A U.S. District Court judge found that, by doing so, the insurance carrier had failed to discharge its obligations solely in the interest of plan participants and beneficiaries as required under ERISA’s duty-of-loyalty provision, Section 404(a).

But the 1st Circuit reversed.

“The centerpiece of [Unum’s] challenge is the assertion that, by establishing the RAAs in accordance with … plan documents, the insurer fully discharged its fiduciary duties,” Judge Bruce M. Selya wrote for the court.

“Consequently, the subsequent relationship between the insurer and the beneficiary was in the nature of a debtor-creditor relationship, governed not by ERISA but by state law,” Selya said. “In other words, when the insurer invested the retained funds and paid interest to the beneficiaries, it was not acting as an ERISA fiduciary. The insurer’s position makes sense, and it is bulwarked by relevant authority.”

Meanwhile, the 1st Circuit also affirmed the trial judge’s finding that Unum’s use of RAAs did not constitute self-dealing in violation of Section 406(b) of ERISA.

The 29-page decision is Merrimon, et al. v. Unum Life Insurance Company of America.

‘Common, convenient and secure’

Unum’s attorney, Donald R. Frederico of Pierce Atwood in Boston, said the decision is important to the insurance industry because it preserves the ability of employers to offer plans providing what he described as a “common, convenient and secure payment method” to beneficiaries.

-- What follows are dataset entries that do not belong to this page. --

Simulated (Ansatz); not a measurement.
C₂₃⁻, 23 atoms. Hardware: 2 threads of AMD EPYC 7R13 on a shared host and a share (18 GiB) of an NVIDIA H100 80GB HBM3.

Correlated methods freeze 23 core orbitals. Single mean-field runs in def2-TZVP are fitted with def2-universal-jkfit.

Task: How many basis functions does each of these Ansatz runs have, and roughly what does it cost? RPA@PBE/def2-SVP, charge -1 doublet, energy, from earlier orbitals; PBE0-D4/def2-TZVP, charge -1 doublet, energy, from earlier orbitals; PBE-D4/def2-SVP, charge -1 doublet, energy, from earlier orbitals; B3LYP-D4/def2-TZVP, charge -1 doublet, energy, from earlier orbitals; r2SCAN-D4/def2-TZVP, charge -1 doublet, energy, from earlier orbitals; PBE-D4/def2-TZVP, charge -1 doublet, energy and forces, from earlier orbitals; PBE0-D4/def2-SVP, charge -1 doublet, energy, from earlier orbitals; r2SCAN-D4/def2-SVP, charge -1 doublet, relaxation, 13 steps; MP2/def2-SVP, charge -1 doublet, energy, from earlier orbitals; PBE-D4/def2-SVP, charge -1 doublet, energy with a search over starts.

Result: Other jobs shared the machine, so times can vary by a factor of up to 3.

A decision affirming the U.S. District Court judge’s finding that Unum breached its duty of loyalty by using RAAs would have introduced significant uncertainty to a statutory regime that is supposed to be predictable, he added.

“It would have discouraged the many insurers that pay group life benefits via RAAs from continuing to do so, and so likely would have deprived countless beneficiaries of the advantages that RAAs offer,” Frederico said.

Stuart T. Rossman of the National Consumer Law Center in Boston, one of the plaintiffs’ attorneys in the case, said his clients were disappointed in the outcome of their appeal. He declined further comment pending a determination whether to seek a rehearing or further appellate review.

But ERISA lawyer Stephen D. Rosenberg, of the McCormack Firm in Boston said the ruling reflects the reality that a service provider needs to be able to structure an ERISA plan in such a way that it is possible to do that kind of business.

“The plaintiffs’ bar is looking for ways defendants are making money or making these services profitable and calling them prohibited transactions or breaches of fiduciary duty,” Rosenberg said. “But this case, which falls in line with cases in other contexts, is saying that as long as the plan beneficiary is getting everything he or she is supposed to be getting under the plan, it’s OK that the insurance company or other service provider is also making a profit.”

Marcia S. Wagner, who heads the Wagner Law Group in Boston, said Merrimon is the third federal circuit-level case in a row in which insurers have withstood class-action challenges to RAAs. However, that does not mean the issue has been laid to rest.

For one thing, the plaintiffs in a 3rd Circuit case, Edmonson v. Lincoln National Life Insurance Company, have appealed to the U.S. Supreme Court, Wagner said.

Meanwhile, the plaintiffs in Merrimon tried to argue that the life insurance policies themselves were plan assets and that the insurer’s exercise of control over the assets by setting up retained asset accounts was a fiduciary act.

The 1st Circuit rejected that argument because it had not been raised in the District Court. But because of the procedural basis of the rejection, Wagner said she could foresee the plaintiffs’ bar trying again on that point.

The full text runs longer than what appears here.